There are other defenses as well. For example, the defendant may show that he was not guilty of willful or deliberate violation of the prior judgment or a decree. The burden of the defendant in raising this defense, however, is not nearly as great as the defendant who claims he is without ability to pay. Consequently, it is appropriate that this defense be viewed against the “extremely lenient view this Court and the courts of this state have taken of contempt proceedings in general.” Furthermore, a contemnor also has available to him the traditional notion of “clean hands” as a defense. Vagueness or the lack of specificity of the decree gives the contemnor another avenue for defense as well.
(Citations omitted) (emphasis added).
¶ 25. To support his argument, Charles cites Webster v. Webster, 17 So.3d 602, 608 (¶ 16) (Miss.Ct.App.2009), where this Court held:
The purpose of civil contempt is to enforce or coerce obedience to the orders of the court. Contempt matters are committed to the substantial discretion of the chancellor. An appellate court will not reverse a chancery court’s finding of contempt when the findings are supported by substantial credible evidence. In a contempt action, involving unpaid child support, when the party entitled to receive support introduces evidence that the party required to pay the support has failed so to do, a prima facie case of contempt has been made. The burden then shifts to the other party to demonstrate a defense for their failure to pay, such as inability to pay, by clear and convincing evidence. In the case at bar, the chancery court had substantial, credible evidence before it to support its finding of contempt.

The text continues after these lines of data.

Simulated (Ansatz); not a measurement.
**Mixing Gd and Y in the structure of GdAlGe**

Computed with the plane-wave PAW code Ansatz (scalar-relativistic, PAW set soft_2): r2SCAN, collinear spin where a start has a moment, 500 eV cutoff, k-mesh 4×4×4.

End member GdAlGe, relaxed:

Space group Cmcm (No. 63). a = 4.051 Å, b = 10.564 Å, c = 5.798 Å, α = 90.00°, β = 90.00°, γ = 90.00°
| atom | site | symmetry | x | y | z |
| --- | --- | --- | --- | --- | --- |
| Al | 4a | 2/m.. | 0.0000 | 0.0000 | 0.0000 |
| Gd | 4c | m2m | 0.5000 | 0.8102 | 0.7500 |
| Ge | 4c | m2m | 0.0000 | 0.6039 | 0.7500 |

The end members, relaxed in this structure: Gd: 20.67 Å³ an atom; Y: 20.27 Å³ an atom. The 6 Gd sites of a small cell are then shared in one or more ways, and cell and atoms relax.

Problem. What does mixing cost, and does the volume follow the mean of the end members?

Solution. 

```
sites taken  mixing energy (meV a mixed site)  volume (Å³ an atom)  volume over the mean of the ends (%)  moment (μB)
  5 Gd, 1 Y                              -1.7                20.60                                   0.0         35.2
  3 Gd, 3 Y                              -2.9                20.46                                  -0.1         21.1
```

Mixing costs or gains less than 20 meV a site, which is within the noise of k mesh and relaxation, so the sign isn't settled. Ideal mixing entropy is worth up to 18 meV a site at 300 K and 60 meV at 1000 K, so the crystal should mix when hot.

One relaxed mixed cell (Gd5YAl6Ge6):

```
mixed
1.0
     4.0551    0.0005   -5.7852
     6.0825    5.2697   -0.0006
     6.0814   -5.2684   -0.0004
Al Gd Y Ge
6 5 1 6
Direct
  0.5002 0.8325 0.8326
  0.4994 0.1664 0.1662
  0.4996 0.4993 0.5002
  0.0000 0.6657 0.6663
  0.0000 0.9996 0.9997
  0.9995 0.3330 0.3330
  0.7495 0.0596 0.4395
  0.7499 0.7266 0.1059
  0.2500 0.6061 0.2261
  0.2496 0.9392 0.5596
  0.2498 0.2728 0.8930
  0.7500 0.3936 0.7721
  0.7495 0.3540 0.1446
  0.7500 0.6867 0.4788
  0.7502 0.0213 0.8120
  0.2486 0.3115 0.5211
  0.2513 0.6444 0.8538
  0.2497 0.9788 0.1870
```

(Citations and quotations omitted).
¶ 26. In the previous section, this Court interpreted paragraph nine in the same manner as the chancellor. Therefore, we have found that there was substantial evidence to support the chancellor’s decision to hold Teresa in contempt. In deciding Teresa’s issue on appeal, we cannot find that the chancellor abused his discretion in awarding attorney’s fees in
¶ 27. We also reject Teresa’s claim that the chancellor’s interpretation of paragraph nine was an unenforceable escalation clause. In Bruce, the supreme court considered a “bonus pay” provision in the child-support calculation. Bruce, 687 So.2d at 1202. The cost of a college education is expensive but it is not “uncertain and indefinite with regard to escalation.” Id. (citations omitted).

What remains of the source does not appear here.